Tuesday, April 30, 2019

PLAY with math words . . . find a poem

A few days ago -- playing with math words -- I found this.


Here's a link to SEARCH results for this blog's presentations of "visual" poetry
and this link leads to information about the 
 NATIONAL MATHEMATICS FESTIVAL 
in Washington, DC this coming Saturday, May 4.

Monday, April 29, 2019

Al-gorithms . . . conform or suffer?

      Thanks to poet/mathematician Scott Williams who alerted me to this work by "a good poet and friend" Stephen Lewandowski, a retired conservation worker and author of 14 books (for example, One Foot) with another on the way.  Steve says this of his poem:  "SPELL" exists because I fear the misuse of algorithms to standardize people . . ."

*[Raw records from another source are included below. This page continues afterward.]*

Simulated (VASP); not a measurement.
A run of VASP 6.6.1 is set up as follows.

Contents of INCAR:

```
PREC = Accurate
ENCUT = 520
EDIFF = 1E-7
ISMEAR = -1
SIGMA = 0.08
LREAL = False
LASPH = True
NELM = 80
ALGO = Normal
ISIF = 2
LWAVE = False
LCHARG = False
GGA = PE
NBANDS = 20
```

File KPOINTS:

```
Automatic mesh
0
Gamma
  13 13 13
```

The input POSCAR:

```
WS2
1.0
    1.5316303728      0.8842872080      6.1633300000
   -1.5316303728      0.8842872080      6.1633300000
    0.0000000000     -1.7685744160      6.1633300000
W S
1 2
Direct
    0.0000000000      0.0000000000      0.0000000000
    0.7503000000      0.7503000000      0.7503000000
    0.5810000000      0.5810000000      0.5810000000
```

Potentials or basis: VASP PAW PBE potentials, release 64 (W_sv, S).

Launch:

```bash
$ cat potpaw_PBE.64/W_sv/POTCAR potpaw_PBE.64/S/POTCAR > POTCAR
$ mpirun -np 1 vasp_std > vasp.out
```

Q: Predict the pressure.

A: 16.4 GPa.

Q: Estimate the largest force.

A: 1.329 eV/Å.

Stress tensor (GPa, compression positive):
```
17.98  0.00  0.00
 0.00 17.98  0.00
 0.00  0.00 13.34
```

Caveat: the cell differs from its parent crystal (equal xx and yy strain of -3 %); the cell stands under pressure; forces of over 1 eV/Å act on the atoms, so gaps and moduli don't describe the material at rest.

A SPELL AGAINST AL-GORITHMS     by Stephen Lewandowski

Named for a man, Abu Ja-far Muhammed ibn Musa,
and the Persian city Khwarizma where he lived
in the year 800, pursuing calculations
arithmetical and al-gebraical.

Begins admirably as
“how to solve a class of problems” and
proceeds through disambiguation to specification by
massaging a mass of data.
If the data are people, then
the massage is called a “census.”  

Wednesday, April 24, 2019

Zero plus anything is . . .

     Poet Jane Hirshfield is an award-winning poet, essayist and translator whose work and I admire and enjoy.  In her collections I have found a thoughtful share of poems with links to mathematics -- and links to my previous postings of her work may be found here.  The MATH theme collection at poets.org has led me to another of her poems and I offer its opening stanzas here:

     Zero Plus Anything Is a World      by Jane Hirshfield

     Four less one is three.

     Three less two is one.

     One less three
     is what, is who,
     remains.     

Monday, April 22, 2019

Poems in support of Earth Day

     These words come from an editorial by Eugene Robinson in the Washington Post in September of 2018.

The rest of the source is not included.